Packs quite a punch doesn’t it? This is what I mean when I say that promises are more powerful than callbacks; it’s not that one is more expressive than the other, they’re computationally equivalent, but in terms of conciseness and power of abstraction there’s just no competition. And this is just a small part of what you can do with promises. A good place to see the power of this style of programming in action is twitter’s finagle stack.

The Errors! The Errors!

All’s well with this model as long as all operations succeed. However, as soon as operations start failing this is a mess. Consider for instance the case where you have numerous concurrent operations running that have timeouts. Errors are propagated through promises nicely so if you’ve set up a failure handler you’ll see the error, but it will look something like this:

Operation timed out
    at promise.js:108:18

And that’s in the best case where error objects have stack traces. Since each step in the chain of promises is detached and runs in a separate turn of the event loop all you’ll see is that some timeout somewhere fired. There’s no telling which operation took too long. As soon as your program is just moderately complex this becomes a major issue. It’s like with normal synchronous programs if there were no stack traces. Stack traces are there for a reason: it sucks to debug without them.
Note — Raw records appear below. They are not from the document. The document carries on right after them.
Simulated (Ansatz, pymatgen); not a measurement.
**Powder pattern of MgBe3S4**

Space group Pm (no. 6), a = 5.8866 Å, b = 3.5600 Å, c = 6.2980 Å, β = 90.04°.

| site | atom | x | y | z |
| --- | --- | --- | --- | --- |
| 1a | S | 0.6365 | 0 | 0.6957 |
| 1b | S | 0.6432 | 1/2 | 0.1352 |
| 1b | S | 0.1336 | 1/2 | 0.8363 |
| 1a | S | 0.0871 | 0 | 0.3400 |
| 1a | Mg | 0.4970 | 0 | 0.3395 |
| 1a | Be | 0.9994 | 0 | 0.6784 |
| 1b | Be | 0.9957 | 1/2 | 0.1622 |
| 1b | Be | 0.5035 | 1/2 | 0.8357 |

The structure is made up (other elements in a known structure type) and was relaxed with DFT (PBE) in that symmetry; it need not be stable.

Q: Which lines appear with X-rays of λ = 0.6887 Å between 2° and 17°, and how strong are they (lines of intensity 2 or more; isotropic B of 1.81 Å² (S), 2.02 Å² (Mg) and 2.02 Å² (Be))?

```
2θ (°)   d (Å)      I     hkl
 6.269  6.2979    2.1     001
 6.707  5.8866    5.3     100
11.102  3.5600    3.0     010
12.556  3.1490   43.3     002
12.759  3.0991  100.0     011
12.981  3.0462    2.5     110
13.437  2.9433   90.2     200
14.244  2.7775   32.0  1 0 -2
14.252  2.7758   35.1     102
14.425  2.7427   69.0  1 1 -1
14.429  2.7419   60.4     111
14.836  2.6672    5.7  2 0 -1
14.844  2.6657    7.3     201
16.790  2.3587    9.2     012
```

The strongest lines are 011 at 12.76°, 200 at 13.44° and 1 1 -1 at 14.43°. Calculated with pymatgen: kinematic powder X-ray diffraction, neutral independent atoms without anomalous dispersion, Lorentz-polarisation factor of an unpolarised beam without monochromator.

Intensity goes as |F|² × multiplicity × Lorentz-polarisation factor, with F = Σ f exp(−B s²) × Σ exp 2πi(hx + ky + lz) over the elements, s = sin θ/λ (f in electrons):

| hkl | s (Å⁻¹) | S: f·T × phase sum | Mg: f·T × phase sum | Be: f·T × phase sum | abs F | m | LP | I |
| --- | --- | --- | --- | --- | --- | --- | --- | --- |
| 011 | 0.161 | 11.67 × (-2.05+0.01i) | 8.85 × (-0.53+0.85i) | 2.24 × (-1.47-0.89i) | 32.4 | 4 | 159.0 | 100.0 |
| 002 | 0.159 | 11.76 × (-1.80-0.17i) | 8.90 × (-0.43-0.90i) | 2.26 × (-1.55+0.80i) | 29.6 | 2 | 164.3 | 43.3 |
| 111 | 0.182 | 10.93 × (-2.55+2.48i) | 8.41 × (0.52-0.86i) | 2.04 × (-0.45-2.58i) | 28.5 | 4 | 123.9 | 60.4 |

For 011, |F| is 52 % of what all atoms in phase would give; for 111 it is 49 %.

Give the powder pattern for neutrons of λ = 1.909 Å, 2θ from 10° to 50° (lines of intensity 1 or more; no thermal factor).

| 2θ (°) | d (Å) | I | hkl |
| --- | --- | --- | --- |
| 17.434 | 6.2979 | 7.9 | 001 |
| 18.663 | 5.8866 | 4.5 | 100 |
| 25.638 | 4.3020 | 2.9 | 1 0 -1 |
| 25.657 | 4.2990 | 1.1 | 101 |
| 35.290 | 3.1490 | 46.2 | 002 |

The stack trace analogy is useful in understanding what information you’d want to have, if you could, when a promise fails. All these patterns of asynchronous operations correspond, when you’re only interested in error reporting, to simple call/return patterns we’re used to. For instance, the join operation is just an asynchronous version of taking a list of functions, calling each one, and returning a list of their results:

function syncJoin(funs) {
  var result = [];
  for (var i = 0; i ... funs.length; i++)
    result.push(funs[i]());
  return result;
}

In this case if calling any of the functions fails then syncJoin will fail and both calls will show up in the stack trace. The same thing holds for join on promises: if join fails because one of the child promises fail you want information about both. The same thing holds for select, for the same reason.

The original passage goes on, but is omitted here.